- The Washington Times - Wednesday, October 11, 2006

Kevin Costner’s character in “No Way Out” jumped off the Whitehurst Freeway and slipped into a Baltimore subway stop to escape the bad guys, a cinematic liberty that possibly is the high point in the life of the 57-year-old roadway.

There is not a lot of love for the freeway, even among those who love the convenience of it. Perhaps the best that can be said of the freeway is that it is highly functional, which is not unimportant.

A Georgetown contingent is looking to raze the freeway, with the help of urban planners. The contingent is ever obsessed with the waterfront property that sits underneath the freeway, no doubt because of an expected bump in property values if the elevated bypass is dispatched to concrete heaven.
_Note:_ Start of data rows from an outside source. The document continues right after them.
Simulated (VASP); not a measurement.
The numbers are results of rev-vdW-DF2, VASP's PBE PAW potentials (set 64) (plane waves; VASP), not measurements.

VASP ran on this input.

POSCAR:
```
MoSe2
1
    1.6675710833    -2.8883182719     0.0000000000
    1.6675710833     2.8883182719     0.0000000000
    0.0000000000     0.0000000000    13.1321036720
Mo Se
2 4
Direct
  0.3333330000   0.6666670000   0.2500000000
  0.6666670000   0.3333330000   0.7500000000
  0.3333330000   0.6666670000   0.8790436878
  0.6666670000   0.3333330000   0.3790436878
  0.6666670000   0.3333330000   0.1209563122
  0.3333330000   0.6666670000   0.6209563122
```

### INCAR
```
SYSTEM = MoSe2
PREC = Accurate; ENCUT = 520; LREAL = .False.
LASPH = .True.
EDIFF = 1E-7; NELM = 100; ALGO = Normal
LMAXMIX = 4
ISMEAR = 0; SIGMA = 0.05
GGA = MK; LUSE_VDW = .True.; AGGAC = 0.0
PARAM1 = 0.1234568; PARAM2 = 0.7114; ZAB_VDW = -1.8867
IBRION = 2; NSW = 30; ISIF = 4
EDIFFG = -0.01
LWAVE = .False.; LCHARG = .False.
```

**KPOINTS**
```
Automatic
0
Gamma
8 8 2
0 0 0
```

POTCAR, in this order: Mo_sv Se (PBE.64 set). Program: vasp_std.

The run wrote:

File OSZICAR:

For now, the freeway is the alternative to the vehicular mess of Georgetown, no small point of concern among the estimated 43,000 commuters who use the bypass on weekdays. To most, the best view of Georgetown comes from the rearview mirror.

That no doubt comes as news to the Georgetown residents who imagine their stretch of asphalt to be the most idyllic in the world. That conceit no doubt intrudes on the Whitehurst debate.

The Whitehurst Freeway has seen worse days, of course, back in the meat-plant days of the 1960s, when a trip on it was best navigated with a clothespin attached to the nose, so awful was the stench. Now that part of Georgetown is a whole lot more hospitable to the nose but no more inviting to non-tourists and those a few years beyond a beer-soaked 21.

Officials with the District Department of Transportation envision a Georgetown without the obtrusive structure: a beautiful waterfront splashed in sun and a pedestrian-friendly area abutting an expanded K Street. It is hard to imagine pedestrians being enthralled with a street that is choked with vehicles, but that is the hope of urban planners.

According to their $540,000 study that took two years to complete, residents will rush to have a picnic along the waterfront, while inhaling vast amounts of carbon monoxide between bites on a sandwich. People have been known to do goofier things than picnic by a parking lot masquerading as a roadway, such as commencing to jog along George Washington Parkway on a 95-degree day with automobiles whizzing past.

For the record: I have no vested interest in the outcome of the Whitehurst squabble. I do wonder if anyone other than Georgetown homeowners and developers will benefit from the razing of this three-quarter-mile freeway. I also wonder how that part of town will be able to assimilate 43,000 daily commuters.

And let’s be honest: Urban planners do not always get it right. If they did, the Whitehurst Freeway would not have been built in 1949, and $35 million would not have been spent to improve it a decade ago.

A Web site devoted to saving the Whitehurst Freeway makes a fair number of compelling points, most having to do with the crush of traffic that inevitably would end up spilling into the streets of Georgetown.

Foggy Bottom residents are skeptical of the plans as well. They fear the razing of the Whitehurst Freeway will lead to development that burdens their corridor of the city even further.

One thing is certain: Traffic is getting only worse in the region, and Georgetown in particular lacks a Metro stop to ease the commuter nightmare. The same goes for Georgetown’s neighbors to the west, in Foxhall, the Palisades and Kent. Many customarily employ the freeway to go to their offices downtown and have been vociferous in their support of the so-called eyesore.

Regardless, DDOT officials have whittled down their proposals to five, none that saves the Whitehurst Freeway.

Georgetown’s residents can take that as a sign to celebrate or buy earplugs, assuming their traffic woes will increase considerably in the distant future.